Robertson and the DDA’s planners acknowledge that the long-term undertaking would require a change in some ingrained habits and a different way of looking at that piece of Biscayne Boulevard — as more of a public space that prioritizes pedestrians and their safety and ease instead of moving cars through quickly. The Biscayne Green concept has its origins in efforts by the DDA to improve safety for people trying to cross the boulevard on foot, an arduous and at times intimidating endeavor, Robertson said.
In the long run, pending approvals by the state, city and county, the plan would take out most of the median parking for a series of public spaces. It would also turn two lanes of motorized traffic in each direction into bike lanes and transit-only lanes, while restoring on-street automobile parking along the boulevard, all of which helps slow down traffic and buffers pedestrians on sidewalks from moving cars. Narrowing the roadway would also make the crossing shorter, safer and more convenient for pedestrians, the DDA says.

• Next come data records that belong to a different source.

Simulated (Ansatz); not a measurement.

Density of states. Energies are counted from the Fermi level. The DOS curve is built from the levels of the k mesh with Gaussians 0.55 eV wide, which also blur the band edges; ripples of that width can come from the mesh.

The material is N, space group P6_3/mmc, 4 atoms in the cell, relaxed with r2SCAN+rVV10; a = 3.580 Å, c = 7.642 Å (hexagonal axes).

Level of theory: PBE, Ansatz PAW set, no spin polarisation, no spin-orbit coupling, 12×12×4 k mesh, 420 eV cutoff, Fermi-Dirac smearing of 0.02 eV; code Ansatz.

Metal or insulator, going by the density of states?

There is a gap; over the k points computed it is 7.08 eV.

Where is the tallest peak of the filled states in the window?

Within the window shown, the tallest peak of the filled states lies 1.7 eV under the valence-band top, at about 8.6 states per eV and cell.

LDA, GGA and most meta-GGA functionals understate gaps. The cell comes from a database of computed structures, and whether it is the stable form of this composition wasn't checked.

The DDA just won a $422,000 grant from the Florida Department of Transportation for a study of the impact of eliminating lanes. Other cities that have slimmed down streets in congested areas, like Manhattan’s Times Square, to create more room for pedestrians and loungers have found that traffic actually flows better and that, as expected, safety for people on foot and on bikes improves markedly.
Because the boulevard already narrows north of the AAA and as it curves at the Miami River, DDA planners don’t believe that taking lanes out between the two spots would significantly affect car-traffic flow, or that those extra lanes offer any real benefit at all. They say the Biscayne Green plan reflects a better balance between the needs of motorists and demand for more pedestrian- and bike-friendly spaces from downtown residents and workers, and is patterned on best practices followed in other major cities.
“We need to start reallocating street space for pedestrians,” said Tony Garcia, principal at Street Plans Collaborative, a planning consultant that’s helping the DDA set up the temporary Biscayne Green, while stressing the project for now “is just a test.”
“It’s a way of getting people comfortable with these things that are done in other places,” Garcia said.
Visitors to the temporary Biscayne Green are encouraged to take Metromover, bike or, of course, walk there. CitiBikes is installing temporary docking stations. Crews are also repainting street crossings in new, eye-catching patterns to lure pedestrians and reinforce their temporary primacy to motorists.
The first block, under the Bayfront Park Metromover station, will have food trucks and seating and tables for public presentations and planning meetings, Garcia said. The second, to its north, will be a mini-park, with exercise stations, a kids’ playground, dog park, fire pit and small-scale reproduction of the Chinese Bridge by the Deering Estate. The northernmost block will be a plaza for hanging out, with seating and tables for eating, as well as a small performance stage.
“There’s been a lot of people walking around and asking what we’re doing,” Garcia said Thursday as he worked on the set-up with city, Miami-Dade County and DDA crews as well as volunteers from Wynwood maker space Moonlighter, who made furniture for the project. “The response has been overwhelmingly positive. Especially from doggy people.”